Thursday, February 23, 2006

Rent

Although director Chris Columbus protested that a critic can't change his vote, I agree with Roger Ebert that Rent, the movie, now on DVD, is probably best for Rentheads. I'm assuming this is the rough equivalent of a Deadhead, Trekkie and whatever they call the Rocky Horror Picture Show fanatics. Although I'm a fan of musical theatre, I'm also an advocate of filmmakers taking Broadway hits into the real world. I liked what Milos Foreman did with Hair and what Rob Marshall did with Chicago. While this was a very true rendition of the play, it just didn't really add that special justification for making it a movie.

What I did love is the story of Rent and the way it highlights the bohemian lifestyle and what it means. This subject is especially near and dear to my heart right now as we just wrapped my own indie film; Valley Fog, which is also about the bohemian lifestyle. So, what exactly is "La Vie Boheme" that the cast sings about? These are the artists. This is the counterculture. This is the very small group of people, in every society, that directly questions the prevailing values embodied in the culture around them. While the bohemians in Rent live the total underclass lifestyle in an aids and drug-ridden squat in 1989 NYC, the lifestyle has been shown more recently in a film called "Undiscovered", which is about a young musician facing the industry.

Undiscovered and Rent have the typical antagonists, the A&R guy, the landlord, the people who want to rape your talent, who want you and need you to sell out. Valley Fog takes this into Silicon Valley as we see these executive level guys exploring the young SF talent in filmmaking. It's the same vampire game shown so brilliantly in The Graduate; the older, established, burdened, trapped generation trying to suck the life out of the young in order to justify their own sad, fearful decisions. I think Rent is too sad. And, with the story coming out of the Reagan era, it is understandably sad. We are at a similar point today, with the conservative right in full control.

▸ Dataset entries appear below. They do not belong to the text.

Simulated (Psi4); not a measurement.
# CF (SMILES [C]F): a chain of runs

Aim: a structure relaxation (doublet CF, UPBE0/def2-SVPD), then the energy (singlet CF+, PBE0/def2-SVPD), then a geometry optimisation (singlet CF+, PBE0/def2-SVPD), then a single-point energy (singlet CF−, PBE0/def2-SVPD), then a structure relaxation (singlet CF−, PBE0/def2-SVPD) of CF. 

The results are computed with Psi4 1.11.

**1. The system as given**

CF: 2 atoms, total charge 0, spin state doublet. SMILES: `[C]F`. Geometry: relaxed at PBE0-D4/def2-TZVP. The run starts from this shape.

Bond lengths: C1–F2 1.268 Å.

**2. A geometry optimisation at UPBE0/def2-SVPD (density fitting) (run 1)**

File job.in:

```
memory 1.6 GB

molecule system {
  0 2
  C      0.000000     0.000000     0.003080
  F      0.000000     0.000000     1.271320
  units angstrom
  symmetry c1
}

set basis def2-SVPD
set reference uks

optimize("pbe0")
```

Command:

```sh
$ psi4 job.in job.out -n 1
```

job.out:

Don't ask about our bohemia today. It doesn't seem to have a strong voice these days. Although the powerful boomers have stood up to the plate with an enormous slate of films this year, and we have label-supported Green Day, Howard Stern, Bram Cohen, and the hackers, I would not call any of that particularly bohemian. We need a grass roots artistic movement and about the closest thing to it that I can see right now, other than possibly the true hip-hop (as opposed to the 50Cent manufactured type) community, also in SF, is the indie film community which is burgeoning beautifully through the film schools, websites, festivals and operations like CinemaSport. This is where many of the brilliant new ideas and observations are springing to life today. So, in the words of Rent, "Viva La Vie Boheme!".